Suspending US-South Korean Wargames Isn’t “Surrendering” to North Korea

Trump wrote on Twitter that suspending US-South Korean wargames was entirely his own initiative because of how expensive and provocative the drills are during a time of such sensitive denuclearization and peace negotiations, rebuffing critics who claimed that he was selling out to North Korea while getting nothing of tangible significance in return. This move confirms the effectiveness of the joint Russian-Chinese proposal for a so-called “double freeze” that was suggested last year, whereby the US would do what Trump just did in suspending its war games with South Korea while North Korea would halt its missile and nuclear tests.

That, however, doesn’t mean that either Eurasian Great Power can expect to play much of a direct role in the ongoing denuclearization process, unless of course both parties – the US and North Korea – allow them to. This isn’t necessarily a negative development because Russia and China won’t be frozen out of the strategic and economic consequences of the successful implementation of any prospective US-North Korean denuclearization deal, with Moscow primed to play a leading role afterwards in spearheading parallel railway and pipeline projects across the peninsula that will strengthen Eurasia’s multipolar integration.

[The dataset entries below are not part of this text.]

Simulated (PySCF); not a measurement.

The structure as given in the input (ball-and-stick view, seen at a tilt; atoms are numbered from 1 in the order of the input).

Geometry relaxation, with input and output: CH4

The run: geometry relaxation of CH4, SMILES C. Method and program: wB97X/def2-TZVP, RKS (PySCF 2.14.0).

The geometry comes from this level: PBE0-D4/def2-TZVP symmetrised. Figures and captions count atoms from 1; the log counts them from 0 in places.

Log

For this vision to sustainably succeed, however, an actual agreement must be struck between Washington and Pyongyang first, which is why it’s so important for these two legally warring adversaries to have enough trust in one another’s intentions that they can even get to that point. Suspending the provocative and costly war games with South Korea – per the joint Russian-Chinese proposal of a “double freeze”, even if it’s never openly admitted to – was a mature move by Trump that shows his sincerity in making progress with Chairman Kim, thereby stabilizing the Korean Peninsula in the process.

As to the claims that Trump was prematurely “surrendering” anything by indefinitely putting these exercises on hold, it should be reminded that the US has enough firepower in the region—including, presumably, nuclear-equipped subs and aircraft – that it could destroy North Korea the moment that a Continuation War broke out, with or without prior war gaming with the South Koreans. In fact, this point makes one wonder why the US even needs over 28,000 troops in the country anyhow when they’re more of a liability than an asset, therefore raising the prospect of their potential withdrawal as the ultimate sweetener for clinching a denuclearization deal with Kim.